IF There Is REALLY a Deal on the Table …
I know what you are thinking … because it is what I am thinking. If Senator Murray and Representative Ryan can agree on a modest budget deal, everyone in Congress should be so relieved that the deal will whisk through both House and Senate and head straight to the President’s desk. Then appropriations staff will have nearly a month to put together an omnibus appropriations bill that is a mix of traditional spending bills for most agencies and a Continuing Resolution (CR) for the handful of bills on which there are disagreements. The “regular order” for appropriations would be restored for FY 14 and maybe FY 15.

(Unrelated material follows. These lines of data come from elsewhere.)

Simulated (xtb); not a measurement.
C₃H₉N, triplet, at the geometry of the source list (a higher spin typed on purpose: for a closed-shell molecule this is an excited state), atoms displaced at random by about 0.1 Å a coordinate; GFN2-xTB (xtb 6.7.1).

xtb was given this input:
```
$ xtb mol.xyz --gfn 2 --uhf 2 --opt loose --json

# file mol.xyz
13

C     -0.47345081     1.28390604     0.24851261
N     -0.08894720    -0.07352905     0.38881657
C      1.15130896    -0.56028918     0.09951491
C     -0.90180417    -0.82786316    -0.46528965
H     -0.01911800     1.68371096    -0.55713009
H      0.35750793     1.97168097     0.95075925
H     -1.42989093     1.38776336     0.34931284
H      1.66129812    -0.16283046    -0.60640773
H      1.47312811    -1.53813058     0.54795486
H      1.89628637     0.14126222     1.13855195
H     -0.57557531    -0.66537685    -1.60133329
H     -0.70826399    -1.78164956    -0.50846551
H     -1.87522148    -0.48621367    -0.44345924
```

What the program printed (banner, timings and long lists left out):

From the standpoint of FDA advocacy, this “if/then” would be ideal. Our interest is in the largest possible amount of non-defense monies becoming available through a budget deal. But even more important is that a budget deal puts FDA’s funding fate back in the hand of the appropriators. How can we be sure this would be good? Because FDA does better under both the House and Senate appropriations bills than under the current CR. Few, if any, other non-defense agencies can say this.
However, there is still a serious possibility that a budget deal may not emerge or may fail to pass the House or the Senate. One of the reported sticking points in negotiations is Republican insistence on cuts to federal retirements — a seeming non-starter for House Budget Committee ranking Democrat Chris Van Hollen, House Minority Leader Steny Hoyer, and Senate Budget Committee chairman, Barbara Mikulski. They are all Maryland Democrats with large federal workforce constituencies.
If a budget deal does emerge and passes both houses, here is a quick guide to how it would affect spending, relative to FY 12, post-sequester FY 13 and the House and Senate marks for FY 14. The total of $1.001 trillion and the defense/non-defense allocation is based on a report in yesterday’s Roll Call. The total in the final deal may be slightly higher or lower, in which case the sector numbers can be adjusted by allocating half of the difference to each.
|Sectors||Budget Control Act (BCA) ceiling for FY 14||FY 14 Short-term CR (FY 13 post-sequester)||House||Senate||Per Roll Call, possible deal with sector increases split 50-50|
|Defense||$498 billion||$517 billion||$546 billion||$ 552 billion||$ 515 billion|
|Non-Defense||$469 billion||$469 billion||$421 billion||$ 504 billion||$ 486 billion|
|Total||$967 billion||$986 billion||$967 billion||$1,056 billion||$1,001 billion|
Finally, the legislative vehicle is likely to be a budget bill rather than a budget resolution. The bill, unlike a resolution, could include the changes to the BCA ceilings and related legal changes and could be voted on once by each house. A resolution — because a separate bill amending BCA would be necessary — would require at least two votes.